Sunday, March 15, 2009

Taxing Health Care Benefits

I read a NY Times article a few days back about taxing healthcare benefits to pay for some of Obama's healthcare reform plan. I thought, practically and politically, it's a bad idea, but it's one of the best ideas I've heard (and McCain had it first, if we believe the article). The political downside is touched on in the article when they talk about Clinton's attempt (which I should look up) and how people who had and enjoyed healthcare benefits were upset to have them taxed. Really though, to me, that's why this is such a good idea.

The very idea that one's own free or subsidized healthcare should not be taxed to assist in providing others with healthcare comes from the fact that we live in a society where we believe that discrimination based on income is acceptable. This is evidenced by the dearth of socialized services, the state of those services, and the stigma we attach to them and the people who use them. If we didn't think this discrimination were okay, we would be working toward some form of socialism.

This situation reminds me of the guy in Michael Moore's documentary Sicko (I think he's some sort of academic) who is explaining the perspective on healthcare in the UK. According to him, we could think of it as similar to universal suffrage. We think of universal suffrage (overtly, at least) as common sense. When there is a society that doesn't practice it, we call them names like "backward" or "oppressive". But it wasn't always that way. The idea of universal suffrage had to be force-fed over and over and over to Western society. The same is true of universal healthcare systems where they exist. It's common sense.

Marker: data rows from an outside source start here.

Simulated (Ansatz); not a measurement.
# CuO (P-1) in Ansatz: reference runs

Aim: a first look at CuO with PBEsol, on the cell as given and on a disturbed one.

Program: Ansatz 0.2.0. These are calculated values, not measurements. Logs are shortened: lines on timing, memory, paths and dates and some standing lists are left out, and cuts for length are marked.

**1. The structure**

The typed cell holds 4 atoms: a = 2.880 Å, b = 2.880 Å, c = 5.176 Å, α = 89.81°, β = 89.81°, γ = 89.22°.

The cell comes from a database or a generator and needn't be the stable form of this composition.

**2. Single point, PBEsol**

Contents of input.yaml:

So if people get upset over a move like this...well, them's the breaks. As long as it's contributing to quality universal healthcare (and I don't imply that it will), then it's worth it. And that's critical: we don't just need healthcare, we need GOOD healthcare. And we're gonna struggle for it, because we also need to change people's minds about universal healthcare (and other socialized, life-affirming services too). We need it such that, if someone can't afford private healthcare on their own or with (taxed) employee assistance, they don't say "man, now I'll have to use universal healthcare;" instead we need them to say "man, good thing there's universal healthcare." It can't just exist. It must exist out of love of people and love of life.